All Section references are in regard to the Restated Agreement.
References to the term “Agreement” in the Restated
Agreement shall be deemed to include this Amendment.
2. Except as expressly modified
herein, the Restated Agreement shall remain in full force and
effect in accordance with its terms, as previously amended. To the
extent that there are any inconsistencies between this Amendment
and the Restated Agreement, as previously amended, the terms of
this Amendment shall supersede the Restated Agreement.

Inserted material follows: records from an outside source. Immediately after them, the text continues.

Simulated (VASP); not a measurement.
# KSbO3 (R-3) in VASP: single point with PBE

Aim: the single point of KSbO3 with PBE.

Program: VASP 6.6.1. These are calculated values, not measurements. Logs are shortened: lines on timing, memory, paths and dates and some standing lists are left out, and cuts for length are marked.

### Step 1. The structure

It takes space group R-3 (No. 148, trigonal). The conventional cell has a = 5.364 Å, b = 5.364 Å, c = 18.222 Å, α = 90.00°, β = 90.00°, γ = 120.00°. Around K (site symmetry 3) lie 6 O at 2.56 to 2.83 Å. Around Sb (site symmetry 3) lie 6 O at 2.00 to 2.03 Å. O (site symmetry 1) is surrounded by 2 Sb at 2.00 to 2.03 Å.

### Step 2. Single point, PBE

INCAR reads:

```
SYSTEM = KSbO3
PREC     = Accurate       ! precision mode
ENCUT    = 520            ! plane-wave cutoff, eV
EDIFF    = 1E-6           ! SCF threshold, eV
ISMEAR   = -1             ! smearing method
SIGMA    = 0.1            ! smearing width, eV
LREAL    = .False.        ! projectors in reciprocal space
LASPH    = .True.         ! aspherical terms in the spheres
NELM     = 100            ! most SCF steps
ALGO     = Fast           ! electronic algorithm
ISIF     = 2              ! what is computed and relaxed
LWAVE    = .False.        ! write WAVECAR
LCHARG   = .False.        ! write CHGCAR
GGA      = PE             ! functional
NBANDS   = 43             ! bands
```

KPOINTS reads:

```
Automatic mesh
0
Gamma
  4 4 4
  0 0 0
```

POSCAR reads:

3. In consideration for any exercise
by Otsuka of its rights under Subsection 8.2.2(a) of the Restated
Agreement, as amended by this Amendment, BMS hereby agrees to, and
shall, pay Otsuka the sum of [*] within ten (10) days after
the 3 rd
Amendment Effective Date.
4. Otsuka and BMS hereby amend and
restate Section 8.2 of the Restated Agreement in its entirety
as follows:
8.2 Patent Infringement by Third
Party .
8.2.1 Notice of Infringement
.
If, during the term of this
Agreement, either party becomes aware of any infringement,
threatened infringement or suspected infringement by any third
party of any Patent Rights in the Field in the Territory, such
party shall promptly give written notice thereof to the other
party, with all available details in its possession. The party
involved in any such action or controlling any action under
Section 8.2.2 or 8.2.3 (the “Active Party”) shall,
in each case except as provided to the contrary in Sections 8.2.2
and 8.2.3: (a) keep the other party (the “Inactive
Party”) reasonably informed of the status of the action
including, but not limited to, significant developments during the
pendency of such action; (b) endeavor to solicit the
participation and views of the Inactive Party during each stage of
the action; and (c) reasonably consider such Inactive
Party’s views, although the Active Party’s judgment
shall control.
8.2.2. Remedies Against
Infringement of Patent Rights in the United States .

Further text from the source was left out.